Using GenerateMD to generate ECFP

User 13b12cda82

13-04-2013 13:42:29

Hello,


 


I am trying to use the API to generate ECFP.


When I run the code below, a table 'SSARSTRUCTURES_MD_ECFP' is generated with the following columns (CD_ID,MD_DATA) but it is totally empty. I am using the latest JCHEM jars ( 5.12.3)


The examples in the docs are very light, for when you are generating from the database. Here is my code:


The ecfp.xml file i used comes with the JCHEM downloads


 



        final ConnectionHandler connectionHandler = Connection.getConnectionHandler(1)


        try {


            final File ecfp = new File("ecfp.xml");


            assert ecfp.exists()


 


            final ECFPParameters ecfpConfig = new ECFPParameters(ecfp);


               GenerateMD generator = new GenerateMD();


            generator.setConnectionHandler(connectionHandler);


 


            generator.setStructureTableName("SSARSTRUCTURES")


            generator.setSelectStatement("SELECT CD_SMILES FROM SSARSTRUCTURES")


            generator.setDescriptor("ecfp", "CF", ecfpConfig, "");


            generator.init();


            generator.run();


            generator.close();


        } catch (Exception tt) {


            tt.printStackTrace()


        }


ChemAxon 1b9e90b2e7

15-04-2013 23:04:16

Hi Jacob,


I could reproduce your issue in a sense, that no ECFP descriptors could have been generated with the code snipplet as above. My test environment was: 1000 structures imported with JChem 5.4.2 into a MySQL (5.5) DB. Then generate ECFP descriptors with the example ecfp.xml with JChem 5.12.3.

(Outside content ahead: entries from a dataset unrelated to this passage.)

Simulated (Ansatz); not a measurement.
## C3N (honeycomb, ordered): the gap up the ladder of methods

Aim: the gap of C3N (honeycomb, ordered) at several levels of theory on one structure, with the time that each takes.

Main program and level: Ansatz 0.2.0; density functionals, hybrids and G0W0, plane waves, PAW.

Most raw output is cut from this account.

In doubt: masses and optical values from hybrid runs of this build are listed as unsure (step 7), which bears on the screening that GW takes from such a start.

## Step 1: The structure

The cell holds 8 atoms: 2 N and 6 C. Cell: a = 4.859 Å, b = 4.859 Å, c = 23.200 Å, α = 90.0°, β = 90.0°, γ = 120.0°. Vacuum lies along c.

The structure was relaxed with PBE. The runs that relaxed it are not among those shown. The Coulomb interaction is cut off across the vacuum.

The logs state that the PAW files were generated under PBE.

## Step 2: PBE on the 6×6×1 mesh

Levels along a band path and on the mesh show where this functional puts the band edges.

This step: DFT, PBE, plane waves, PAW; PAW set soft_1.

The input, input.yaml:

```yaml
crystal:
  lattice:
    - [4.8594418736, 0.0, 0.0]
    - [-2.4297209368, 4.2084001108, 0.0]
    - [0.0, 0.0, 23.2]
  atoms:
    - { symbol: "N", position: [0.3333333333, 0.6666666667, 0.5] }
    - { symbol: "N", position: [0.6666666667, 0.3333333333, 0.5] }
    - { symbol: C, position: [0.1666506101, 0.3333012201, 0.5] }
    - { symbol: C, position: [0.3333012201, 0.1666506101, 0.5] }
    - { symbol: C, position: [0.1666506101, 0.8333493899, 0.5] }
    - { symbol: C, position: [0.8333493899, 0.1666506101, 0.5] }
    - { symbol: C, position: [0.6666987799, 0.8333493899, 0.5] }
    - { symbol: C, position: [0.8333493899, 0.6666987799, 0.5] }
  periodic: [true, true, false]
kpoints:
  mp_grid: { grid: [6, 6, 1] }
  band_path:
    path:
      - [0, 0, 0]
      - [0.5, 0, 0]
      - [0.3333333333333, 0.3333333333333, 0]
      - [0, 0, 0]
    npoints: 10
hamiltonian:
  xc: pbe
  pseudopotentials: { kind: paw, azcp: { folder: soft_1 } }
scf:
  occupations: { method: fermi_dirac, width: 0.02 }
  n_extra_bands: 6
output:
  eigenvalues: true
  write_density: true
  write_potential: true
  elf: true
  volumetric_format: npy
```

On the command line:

I got the following exception:


Exception in thread "main" chemaxon.descriptors.MDGeneratorException: You have an error in your SQL syntax; check the manual that corresponds to your MySQL server version for the right syntax to use near 'SELECT CD_SMILES FROM SSARSTRUCTURES' at line 1
    at chemaxon.descriptors.GenerateMD.init(GenerateMD.java:670)
    at test.ECFPDemo.main(ECFPDemo.java:41)


The fix:


The line "generator.setSelectStatement("SELECT CD_SMILES FROM SSARSTRUCTURES");" should be removed and the


generator.setDescriptor("ecfp", "FP", ecfpConfig, ""); should be changed to


generator.setDescriptor("ecfp", "ECFP", ecfpConfig, "");


 


With these minor modifications the code snipplet could generate the ECFP descriptor table correctly.


Please see this version attached.


Kind regards,


Adrian


 


 

ChemAxon 1b9e90b2e7

16-04-2013 13:40:48

Hi Jacob,


if you are interested in the Descriptors API itself, without the persistence functionality please see the attached source code example. This contains the generation of descriptors based on the parameter files, and the comparison of such descriptors according to selected metrics. (Tanimoto)


In the next, 6.0 release we will provide a type safe, redesigned API for this functionality.


Hope this helps,


Adrian

User 13b12cda82

16-04-2013 17:00:13

Thank you.


 


When i generated the ECFP's in the database, i do get a column that has BLOB data. Is there a way to deserialize the BLOB into a string, or better store the data as String instead of BLOBS?

ChemAxon 1b9e90b2e7

17-04-2013 13:18:38

Hi Jacob,


yes, there is a way to deserialize the BLOB data into various data representations. You can convert the "BLOB" field into string of zeros an ones. See the attached code example.


This data representation requires a single byte (a character) for every 0s and 1s, while the more concise native format, which is stored in db uses a single bit per each.


Hope this helps.


Reagards,


Adrian

User 13b12cda82

17-04-2013 13:56:02

Thank you. This helps, but could i do the deserialization before i store it in the database?

ChemAxon 1b9e90b2e7

17-04-2013 14:26:03










jasiedu wrote:

Thank you. This helps, but could i do the deserialization before i store it in the database?



Currently it is not possible to select the data representation of the descriptor to persist into the db.


What I would do here is after generating the descriptors in the standard format with the ChemAxon API, I would generate an extra column or a relational table containing the same descriptor in the format you need as an extra step. This extra step may be based upon the previous code example.


Please note that ChemAxon`s similarity calculations uses the our standard concise binary representation as an input. If you need some other similarity metrics that is not covered by our products, please let me know.


Kind regards,


Adrian

User 13b12cda82

18-04-2013 00:48:51










adrian wrote:










jasiedu wrote:

Thank you. This helps, but could i do the deserialization before i store it in the database?



Currently it is not possible to select the data representation of the descriptor to persist into the db.


What I would do here is after generating the descriptors in the standard format with the ChemAxon API, I would generate an extra column or a relational table containing the same descriptor in the format you need as an extra step. This extra step may be based upon the previous code example.


Please note that ChemAxon`s similarity calculations uses the our standard concise binary representation as an input. If you need some other similarity metrics that is not covered by our products, please let me know.


Kind regards,


Adrian



 


OK. Thank you. Would try it out tonight